Coq au Vin Find out how to prepare a flavorful Coq au Vin recipe from our Silver Oak Napa Valley winery chef, Dominic Orsini. Pair with a glass of Cabernet Sauvignon.
Coq au Vin

Coq au Vin

“Rooster in Wine”

An old rooster is traditionally cooked in this classic dish, because its connective tissue makes the broth rich and very flavorful. Finding a rooster to braise can be a pretty difficult task here in the U.S., so a large chicken is a good substitution.
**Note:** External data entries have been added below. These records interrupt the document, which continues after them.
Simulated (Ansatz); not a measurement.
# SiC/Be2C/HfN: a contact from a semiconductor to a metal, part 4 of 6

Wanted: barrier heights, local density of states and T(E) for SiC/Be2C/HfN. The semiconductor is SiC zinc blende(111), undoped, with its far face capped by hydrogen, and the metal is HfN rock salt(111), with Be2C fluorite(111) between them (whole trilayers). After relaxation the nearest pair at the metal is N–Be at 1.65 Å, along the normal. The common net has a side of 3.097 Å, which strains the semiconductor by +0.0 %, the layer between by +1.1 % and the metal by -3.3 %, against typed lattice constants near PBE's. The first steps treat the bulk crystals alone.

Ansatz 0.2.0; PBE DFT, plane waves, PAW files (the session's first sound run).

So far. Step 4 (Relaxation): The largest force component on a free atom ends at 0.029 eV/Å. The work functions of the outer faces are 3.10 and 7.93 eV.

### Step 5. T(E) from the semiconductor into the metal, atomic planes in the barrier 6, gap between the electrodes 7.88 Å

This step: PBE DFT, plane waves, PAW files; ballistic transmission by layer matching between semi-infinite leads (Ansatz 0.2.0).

Serves 6 / Prep Time: / Total Time:


  1. Preheat oven to 350°F.
  2. Place the chicken pieces in a large bowl and evenly season with salt and pepper. Add the flour and toss to coat.
  3. In a large Dutch oven, heat the canola oil over high heat. In batches, sear the chicken until golden brown on all sides. Transfer to a plate and repeat with remaining chicken. Discard the excess oil.
  4. Place the peppercorns, parsley, thyme, garlic, and bay leaves on a piece of cheesecloth, gather and secure with kitchen string to make a bouquet garni.
  5. Return the chicken to the pot with the wine, broth, bouquet garni, salt, and pepper. Bring to a simmer, cover with a lid and place in the oven and cook for 2 hours.
  6. During the last 30 minutes of cooking time, combine the bacon and olive oil in a large sauté pan over medium-high heat. Cook until the bacon is golden brown, 8 to 10 minutes, stirring frequently. Pour off all but 2 tablespoons bacon fat. Add the mushrooms and sauté until golden brown, about 5 minutes, then add the onion, celery and carrot and cook until the vegetables are tender, about 5 more minutes, stirring frequently.
  7. Add the bacon and vegetables to the chicken. Continue to cook the stew in the oven until the chicken is tender, about 30 minutes more. Taste for seasoning.
  8. Serve ladled over egg noodles, mashed potatoes, rice, or polenta.

Chef’s Note:

People often chuckle when I suggest cooking with our Silver Oak and Twomey Wines. While this may not be financially viable for some, I do want to stress the importance of the quality of the wine you use, especially for a wine-centric dish like this. For coq au vin, the quality of the Pinot Noir is very important. Choose a wine that you would drink on its own. If the wine is too tart or high in acid, the sauce in this dish will be very sour.